To test this theory, I decided to visit an even worse place. A place more grey, dirty, miserable, feral than Daring Heights. I am, of course, talking about the pit of squalor known as Port Ffirst. And let me say, it certainly gives Daring Heights a run for its money.
Speaking of money, I agreed to accompany a team of mercenaries into the basement of the Cavernous Seashank, in order to resolve a rodent issue. As if the Seashank isn’t already the filthiest establishment in Port Ffirst, the landlord was complaining about a rat infestation. Some of his staff had been down into the basement to fetch ale, and had not come back. This seemed like carelessness to me, and a sign of a poor manager. The solution was perfectly clear – if you pay your underlings too generously, they’ll doubtless take the money and run… I know I would, naturally. If you pay them less, what other option to they have but to dutifully return for more work?

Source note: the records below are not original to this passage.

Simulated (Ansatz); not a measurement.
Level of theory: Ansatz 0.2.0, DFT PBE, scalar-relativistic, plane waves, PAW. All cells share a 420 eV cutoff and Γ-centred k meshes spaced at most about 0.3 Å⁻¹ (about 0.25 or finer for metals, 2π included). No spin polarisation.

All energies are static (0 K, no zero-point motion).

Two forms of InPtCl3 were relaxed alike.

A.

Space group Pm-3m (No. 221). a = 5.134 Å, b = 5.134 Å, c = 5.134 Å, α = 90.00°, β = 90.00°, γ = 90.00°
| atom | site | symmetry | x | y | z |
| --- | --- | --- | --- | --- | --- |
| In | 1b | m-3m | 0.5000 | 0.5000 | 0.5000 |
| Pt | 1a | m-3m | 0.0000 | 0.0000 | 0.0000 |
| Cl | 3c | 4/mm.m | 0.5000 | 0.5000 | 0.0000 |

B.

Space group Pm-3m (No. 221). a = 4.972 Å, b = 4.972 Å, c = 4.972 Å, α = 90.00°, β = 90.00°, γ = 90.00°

I was not being paid to educate the ignoramus about labour economics, so I decided to simply do the job, watch in amusement if any of the mercenaries died, take the money, and get the hell out of this city at the first opportunity.
A wall in the basement had fallen in and the rats were popping up from the sewers, so we proceeded as far as was comfortable – and reasonable for the job – and slaughtered enough of the creatures to be considered adequate for payment. I wielded my umbrella in the form of a battleaxe, and it proved satisfyingly lethal against these creatures.
I understand the Port Ffirst sewage system is extensive, so it is likely there are many more of these disgusting creatures spawning underneath the entire city. Not my problem, not my concern. I had had my fill of Port Ffirst, and I was ready to return to the surface and leave the rats to take over.
When we returned to the Seashank, our Dwarf put up a temporary wall in the basement to keep the vermin out, which was more than we had bargained for and did not earn him a copper bit more than the rest of us.
See? The less you pay, the more you get. And that’s how to treat a hireling.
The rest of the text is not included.